Title-Only Spam Detection Research #1

I’ve been doing a bit of work on an adjunct to Bayesian spam filtering systems.  The basic idea is to  do some follow-on analysis of email messages Bayesian systems categorize as uncertains. I implement a hashing scheme, build a corpus, then check mail Bayesian filters don’t catch against the corpus.

Preamble

Let’s get some terminology and other stuff out of the way.

Spam: unsolicited email.

Bayesian: reaching a conclusion using some uncertain elements.  The wikipedia entry explains it.

Bayesian classification systems: A strict way of describing programs like SpamBayes or SpamAssassin.

Title or title header: This is the part of the email that is displayed as the title of the email.

Body: This is the part of the email where most of the text of the email is kept.

Why I chose to work on this already-solved problem. As an email server admin, the problem isn’t ’solved.’    Bayesian systems are very good. (with some limitations) Focusing on the limitations stands the best chance of making spam filtering much better.  The notion of “standing on the shoulder of giants” applies.

What are you doing differently? First, I’m using only analyzing the title of the email.  Introducing body analysis is recreating the work of Bayesian filters.  Second, I’m using a less well known algorithm and  applying it to the spam problem.  Lastly, titles with variations on words can be reliably detected. ‘V1agra’ and ‘Viagr@’ and ‘Viagra’ are detected as similar.  The resulting corpus isn’t particularly large.

Reductionist dismisal of the work:

  • This is a naive method, and therefore it’s non-special.  I’d argue it’s a moot point. It’s less than 100% naive for a couple of reasons, all of which can easily be shouted down by someone with a higher socio-economic rank and sufficient buzz-word use.
  • I’m unqualified.   My socio-economic standing does not exceed the title researcher, programmer or scholar.  Nor is the effort mathematically spectacular.   Another person with sufficient socio-economic standing will probably implement it and garner far more attention.
  • This article isn’t sufficiently filled with cryptic vocabulary, therefore the process isn’t special. It’s unfortunate that vocabulary is used to establish social rank and therefore exclude. I chose to minimize the buzz-wordiness. The next person pursuing this method won’t advance the concepts and use far more cryptic language. They will however ill garner more attention using specialized vocabulary.

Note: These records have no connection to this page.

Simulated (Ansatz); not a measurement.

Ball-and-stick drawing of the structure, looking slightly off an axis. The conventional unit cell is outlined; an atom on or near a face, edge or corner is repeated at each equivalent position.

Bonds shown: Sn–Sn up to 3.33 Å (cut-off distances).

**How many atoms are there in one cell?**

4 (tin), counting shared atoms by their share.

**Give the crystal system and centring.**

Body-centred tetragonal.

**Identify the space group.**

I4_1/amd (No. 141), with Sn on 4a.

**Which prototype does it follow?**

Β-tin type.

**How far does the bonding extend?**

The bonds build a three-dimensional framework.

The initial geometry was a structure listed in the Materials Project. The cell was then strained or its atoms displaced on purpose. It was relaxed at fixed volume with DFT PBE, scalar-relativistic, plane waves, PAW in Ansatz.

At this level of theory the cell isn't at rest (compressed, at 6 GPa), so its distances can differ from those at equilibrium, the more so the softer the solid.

The Proposal: Detect Spam Analyzing the Email Title

Why choose to analyze only the title?

  1. Bayesian systems already analyze the email body.
  2. Bayesian systems tend to fail to detect spam with brief titles and similarly brief bodies.
  3. I want to be able to scale the solution well beyond Bayesian systems.  As some email admins already know, Bayesian email filters are extremely resource intensive when you  are hosting a large number of email accounts.

The Algorithm: Rabin-Karp

Why Rabin-Karp?

  1. Because it seems to be suited to the job of  finding strings while exhibiting the potential to scale way beyond Bayesian classification systems.
  2. It is already used as a plagarism detector.
  3. Other string searching algorithms have problems when applied to spam detection.    Most string searching algo’s are built on the assumption of discreet words.  A spammer can break the filter by confounding the definition of a ‘word.’

Build a Corpus

Step 1: I grabbed 17 spam titles and stuck them in a text file. When building the corpus, I keep all characters between A and Z and force everything into lower case.  The program then loops through possible window values and generates hash values.  I send the results into a SQLite database.  There are *much* faster ways to store the data, but this worked for me in the research phase.

Some notes about the window used to compute the hashes.  The window range I used was a minimum of 3 and a maximum of 10 characters.  What one would do with the variability is an open question.  If one uses too big a window to detect spam, then the filter will fail to detect spam.  If one uses too small a window, this may be too resource intensive.  I would think that randomly assigning the window would make it harder to break the filter.  Maybe it’s a moot point and a small window should be the standard.

Test the Classification System

To test the accuracy of classifying emails, I do a simple SQL lookup on windowed (see wikipedia reference) hashes of a title string to see if the hash exists in the database.  If it does, it gets 3 points.  The process for each email title goes something like this:

  • If the sum of points squared is less than 120 then the program keeps checking the title string for more hashes.
  • If the current sum of points squared is greater than 120, then I assume it is spam and move to the next email.   The high score results because the title is very close to what’s in the corpus.  I don’t have to search the whole subject string if the score breaks 120 sooner than the end of the string.

Test Results

title Score Corpus Info
oysterperpetual

cosmographdaytona

256 in corpus
Fwd: Cookie Booth this Sun? 0 Not spam, not in corpus
Casino’s_Best PlAyer is Welcome!! 64 Gold Best Casino : Usa Player welcome!!!!
I’m tired of viagra ads 144 Not in corpus, a title from an exasperated friend
sale visit our website today and

buy replica items cheaper

9 Not in corpus
@derall and V1codin online 64 _Percocet__Adderall_Cialis

_Viagra_Ritalin!!!

Next Step

I need a bigger body of email titles to test and add to the corpus.   If you would like to provide some, then please contact me.  The title header just needs to be in a flat file, one per line, no opening/closing quotes needed.

Another step to sanitize the subject data is to strip “the”, most prepositions, and “of the”, “in the”, “to the”, “on the”, “for the”, “and the”, “that the”, “at the”, “to be” and “in a” out of the subject string.  I don’t know what effect this would have, but it is all noise.